2025-01-30 08:26 AM
Hello everyone,
I’m trying to run a model on an STM32 MCU with Neural-ART using the ST Edge AI Developer Cloud.
The final model includes GRU layers, but when I attempt to quantize and then optimize it, I encounter issues. To debug this, I created a minimal test model, which is as follows:
class GRUTEST(nn.Module):
def __init__(self, hidden_layer_size, n_layers, output_size, dropout, device):
super(GRUTEST, self).__init__()
self.device = device
self.hidden_layer_size = hidden_layer_size
self.n_layers = n_layers
self.rnn = nn.GRU(256, hidden_layer_size, n_layers, batch_first=True, dropout=dropout, bidirectional=False)
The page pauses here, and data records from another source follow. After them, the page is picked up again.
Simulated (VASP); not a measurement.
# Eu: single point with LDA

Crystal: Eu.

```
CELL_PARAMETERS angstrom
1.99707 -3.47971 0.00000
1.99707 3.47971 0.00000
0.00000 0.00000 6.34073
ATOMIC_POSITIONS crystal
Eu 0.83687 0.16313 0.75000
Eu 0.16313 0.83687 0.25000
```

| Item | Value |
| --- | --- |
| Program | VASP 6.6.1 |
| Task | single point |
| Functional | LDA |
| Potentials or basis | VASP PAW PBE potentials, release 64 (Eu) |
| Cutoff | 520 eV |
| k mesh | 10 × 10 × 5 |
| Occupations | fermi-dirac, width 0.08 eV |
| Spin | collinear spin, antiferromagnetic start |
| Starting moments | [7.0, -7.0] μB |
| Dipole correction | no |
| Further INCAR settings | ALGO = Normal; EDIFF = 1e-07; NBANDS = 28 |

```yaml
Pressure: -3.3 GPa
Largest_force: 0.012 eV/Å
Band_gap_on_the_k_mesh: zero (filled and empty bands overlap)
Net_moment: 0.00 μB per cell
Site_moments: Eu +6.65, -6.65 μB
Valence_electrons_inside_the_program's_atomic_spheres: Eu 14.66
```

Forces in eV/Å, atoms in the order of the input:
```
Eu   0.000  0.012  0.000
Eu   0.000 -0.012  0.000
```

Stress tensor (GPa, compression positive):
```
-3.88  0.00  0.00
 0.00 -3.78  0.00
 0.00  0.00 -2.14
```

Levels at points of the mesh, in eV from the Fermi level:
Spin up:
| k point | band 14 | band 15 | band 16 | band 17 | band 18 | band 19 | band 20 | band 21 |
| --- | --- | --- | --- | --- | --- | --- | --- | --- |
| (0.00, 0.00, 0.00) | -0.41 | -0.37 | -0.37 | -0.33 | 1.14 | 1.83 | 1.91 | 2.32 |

self.fc = nn.Linear(64, output_size)
def forward(self, x):
x, _ = self.rnn(x)
x = self.fc(x[:, -1, :])
return x
I then convert this model to ONNX as follows:
torch_model = GRUTEST(
hidden_layer_size=64,
n_layers=2,
output_size=1,
dropout=0.2,
device='cpu'
)
torch_model.eval()
torch.onnx.export(
torch_model,
torch.randn(1, 1, 256),
"modelGRU.onnx",
opset_version=15,
input_names=["input"],
output_names=["output"],
dynamic_axes={"input": {0: "batch_size"}, "output": {0: "batch_size"}},
export_params=True,
keep_initializers_as_inputs=False
)
I successfully perform per-channel quantization, but as soon as I reach the optimization step (with default optimization options), I get the following error—both with the quantized and non-quantized versions of the model:
TOOL ERROR: operands could not be broadcast together with shapes (256,) (128,).
If I replace the GRU with an LSTM model:
class LSTMTEST(nn.Module):
def __init__(self, hidden_layer_size, n_layers, output_size, dropout, device):
super(LSTMTEST, self).__init__()
self.device = device
self.hidden_layer_size = hidden_layer_size
self.n_layers = n_layers
self.rnn = nn.LSTM(256, hidden_layer_size, n_layers, batch_first=True, dropout=dropout, bidirectional=False)
self.fc = nn.Linear(64, output_size)
def forward(self, x):
batch_size = x.size(0)
h_0 = torch.zeros(self.n_layers, batch_size, self.hidden_layer_size, device=x.device)
c_0 = torch.zeros(self.n_layers, batch_size, self.hidden_layer_size, device=x.device)
x, _ = self.rnn(x, (h_0, c_0))
x = self.fc(x[:, -1, :])
return x
Even though I explicitly define h_0 and c_0, I still get the following error:
NOT IMPLEMENTED: Sixth input (initial_h) of LSTM _rnn_LSTM_output_0_forward is not constant or constant propagation was not able to compute it
Would anyone be able to point out what I’m doing wrong?
Thanks in advance!
2025-01-31 06:59 AM
Hello @Dresult,
The neural-art does not support GRU nor LSTM. You can find the list of supported layers here:
https://stedgeai-dc.st.com/assets/embedded-docs/stneuralart_operator_support.html
Have a good day,
Julian
2025-02-03 03:27 AM
Hello @Julian E.
Thanks for your answer, I hadn't check the page dedicated to the NPU. Now, it makes sense.
However, I am also trying to deploy the model on the STM32 MCUs and MPUs but when it comes to the optimaztion step, the process hangs. I tried with both the ST Edge AI Core 2.0 and the STM32Cube.AI 9.0. Do GRU and LSTM layers remain unsupported even on these platforms ?